As I noted in an earlier post, the “Share” feature of typical Social Media (like Google+) delivers useful benefits to marketers working on the complex sale. Present appropriate and engaging topics germane to your product or solution to attract the attention of “friends,” colleagues, contacts. The information you receive will deepen your qualification and understanding of the prospect. The fact is that the comments submitted by these individuals will provide rich information about roles, levels of authority and ongoing programs undertaken by specific prospects.
It is often difficult to engage important contacts at prospect businesses through teleprospecting alone, especially when the teleprospecting effort takes place through a direct, “cold call” effort. On the other hand, teleprospecting is an entirely suitable technique to use as a follow up to a posted comment from a contact on a “shared” topic relevant to the complex sale. In this case the person on the other end of the line will often be more receptive to the telephone call and willing to share information. The reasons for his/her receptivity are that the teleprospecting call is not obviously a sales call, and the offline nature of the interaction respects Discussion group etiquette (a carry over from the News Groups that preceeded today’s Social Media discussions) for sub discussions of topics.
These discussions can also serve as a rich “honey pot” for contacts and, therefore, an excellent means of growing address lists. Better use the resources that otherwise would pay for mass email campaigns to fund the cost of creative management of a Google+ or FaceBook (or even LinkedIn) membership. As your address book grows, the summary understanding about individual prospects (critically important to the success of your complex sale) can be expanded and enhanced through a uniform application of teleprospecting for all targeted contacts. The scripts for these telephone calls should be “survey-centric.” Your teleprospectors must keep in mind that they are on a fact finding mission and, by no means chasing a sale.

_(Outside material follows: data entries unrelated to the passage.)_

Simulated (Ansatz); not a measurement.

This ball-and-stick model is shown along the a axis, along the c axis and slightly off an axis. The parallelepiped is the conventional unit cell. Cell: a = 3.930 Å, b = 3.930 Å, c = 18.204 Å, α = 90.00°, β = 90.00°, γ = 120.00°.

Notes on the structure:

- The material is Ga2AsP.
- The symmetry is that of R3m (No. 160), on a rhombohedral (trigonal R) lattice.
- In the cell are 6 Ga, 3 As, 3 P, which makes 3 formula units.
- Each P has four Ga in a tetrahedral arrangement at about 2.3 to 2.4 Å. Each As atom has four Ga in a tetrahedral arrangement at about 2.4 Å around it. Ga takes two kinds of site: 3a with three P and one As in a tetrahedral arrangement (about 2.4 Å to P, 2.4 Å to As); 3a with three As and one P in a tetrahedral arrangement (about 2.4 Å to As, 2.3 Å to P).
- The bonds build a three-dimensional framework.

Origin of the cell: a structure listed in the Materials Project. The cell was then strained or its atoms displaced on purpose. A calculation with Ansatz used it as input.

Be sure to add the collected information to your knowledge base for the prospect. As you review the information look out for indication of the maturity of the prospect business with regard to the objective of your complex sales campaign. Be wary of indicators of an immature understanding. Recognize that an indicator of an immature understanding is a reason to either stop the complex sales campaign, or, at a minimum, realign the campaign along more realistic lines. I have seen too many clients “wander in the desert” through meeting after meeting with promising contacts locked into immature organizations that lack the capacity to proceed as the result of an immature understanding of the rationale for a complex sale.